It's hard to find any solid canonic answer to things like this, but let's take a look at it from an analytical standpoint.
There are three possible answers:
First option : Someone had given the order, or flipped a switch, to make the Garbage Compactor do its thing (hopefully with the chance of killing the people in it.)
This seems like the most plausible thing at first. The heroes are being chased, they jump down a vent and find themselves in the trash compactor, and the villains of the movie activate them to worsen their peril.
But after looking at the scene a bit, it seems highly unlikely, the biggest con being that Imperial ships, and even the death star, seems to have no to low surveillance, so no one could really validate that they were down there.
Alas, Han Solo actually gives us the best clue in his quote : "It's not gonna' take them long to figure out what happened to us." clearly meaning that they escaped down the garbage chute.
And given the squad is right on their heels, and a big blasted hole can be seen in the corridor, it would not be unlikely that one trooper reported "Sir, they fled down the garbage chute", and another went "activate all garbage compactors, that should take care of them".
But in fairness, let's look at the other possible options:
Second option : The garbage compactor just compacts within a certain time interval, and was doing so here.
Now this is a horrible impractical invention if it's true. Having compactors set on an interval, would make them cost power when no trash is even there, and if they get overflooded, there would be nothing to do but wait to the next cycle. Then again, the garbage compactors are rather inefficient due to other things, like :
- Would not vents leading into any garbage-disposal system allow the fetid smell of rotting garbage, spores, molds, etc., to seep up into the rest of the Death Star?
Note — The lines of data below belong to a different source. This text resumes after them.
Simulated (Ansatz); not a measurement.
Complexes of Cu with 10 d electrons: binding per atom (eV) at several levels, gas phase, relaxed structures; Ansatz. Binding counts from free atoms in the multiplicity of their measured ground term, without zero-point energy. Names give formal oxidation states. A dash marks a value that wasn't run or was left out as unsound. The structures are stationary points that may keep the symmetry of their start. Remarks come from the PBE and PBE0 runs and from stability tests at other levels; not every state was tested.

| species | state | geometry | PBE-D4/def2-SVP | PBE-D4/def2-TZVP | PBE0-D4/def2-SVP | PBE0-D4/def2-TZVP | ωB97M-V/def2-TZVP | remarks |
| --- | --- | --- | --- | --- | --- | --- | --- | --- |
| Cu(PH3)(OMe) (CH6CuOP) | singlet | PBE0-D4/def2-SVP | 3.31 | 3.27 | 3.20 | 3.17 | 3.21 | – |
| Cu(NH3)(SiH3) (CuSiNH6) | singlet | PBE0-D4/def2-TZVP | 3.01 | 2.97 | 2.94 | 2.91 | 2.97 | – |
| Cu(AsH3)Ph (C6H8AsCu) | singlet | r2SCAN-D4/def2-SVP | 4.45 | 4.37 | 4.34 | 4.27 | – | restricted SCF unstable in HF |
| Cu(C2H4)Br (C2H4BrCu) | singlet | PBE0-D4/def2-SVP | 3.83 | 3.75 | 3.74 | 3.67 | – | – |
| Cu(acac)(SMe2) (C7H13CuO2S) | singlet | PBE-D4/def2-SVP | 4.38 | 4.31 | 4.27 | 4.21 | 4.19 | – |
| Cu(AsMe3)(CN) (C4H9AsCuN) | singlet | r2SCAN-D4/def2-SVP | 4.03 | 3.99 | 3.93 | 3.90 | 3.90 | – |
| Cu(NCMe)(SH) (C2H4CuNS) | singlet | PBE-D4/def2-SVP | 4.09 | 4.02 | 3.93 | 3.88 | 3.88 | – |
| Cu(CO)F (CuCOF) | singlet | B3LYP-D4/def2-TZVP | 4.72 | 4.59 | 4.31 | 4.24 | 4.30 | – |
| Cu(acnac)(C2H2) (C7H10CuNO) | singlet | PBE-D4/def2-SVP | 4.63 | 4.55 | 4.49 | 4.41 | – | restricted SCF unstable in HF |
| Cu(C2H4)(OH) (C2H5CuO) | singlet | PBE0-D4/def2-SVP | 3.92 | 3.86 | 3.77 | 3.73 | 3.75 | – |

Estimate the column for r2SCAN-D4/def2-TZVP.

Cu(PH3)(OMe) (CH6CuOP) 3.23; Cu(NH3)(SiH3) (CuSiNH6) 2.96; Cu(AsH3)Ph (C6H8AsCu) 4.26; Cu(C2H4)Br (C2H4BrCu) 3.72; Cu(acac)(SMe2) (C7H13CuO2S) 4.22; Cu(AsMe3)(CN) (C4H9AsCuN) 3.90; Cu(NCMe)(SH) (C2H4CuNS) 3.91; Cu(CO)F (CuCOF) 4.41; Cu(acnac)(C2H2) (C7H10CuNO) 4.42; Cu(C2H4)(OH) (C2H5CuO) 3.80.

- Would not it have been more prudent for the designers of the Death Star to opt for a closed system, like a septic tank?
- Why do both walls of the trash compactor move towards each other, rather than employing a one-movable-wall system that would thus rely on the anchored stability, to say nothing of the strength, of the other, non-moving wall, to crush trash more effectively?
So since there are no clues in the movies about this system, we can only say that it's highly unlikely. Given that the existing waste has mold, rust, heck even a native creature living there, its clear that these intervals would have to be wide apart. Having said that, Han Solo and friends are having a string of bad luck, so yeah...
Third option : The garbage compactor starts it's process when it's reached a certain amount of trash, or detected any specific elements.
This would be the logical way of building a deep space garbage disposal unit, BUT there is still plenty of room in the garbage compactor when it starts. Some say that it might be triggered by weight, and our four heroes triggered some weightplate, but that would make no sense to build a garbage sensory system on this.
A theory is that the garbage room detected lifesigns, and to get rid of the Dianoga that plague the trash systems. But if this is true, it's clearly super ineffective.
Lastly, some say that the process is triggered by the blaster rifle being fired at the door. Personally, I don't understand why this sensor would be installed (and even less who installs a door in the bottom of a garbage compactor), and the room doesn't really seem to "care" that the laser beam bounces around.
Fun fact : Did you know that the texture of the garbage walls were recycled as internal wall texture for the WALL-A robots in the movie Wall-E ? Well now you do.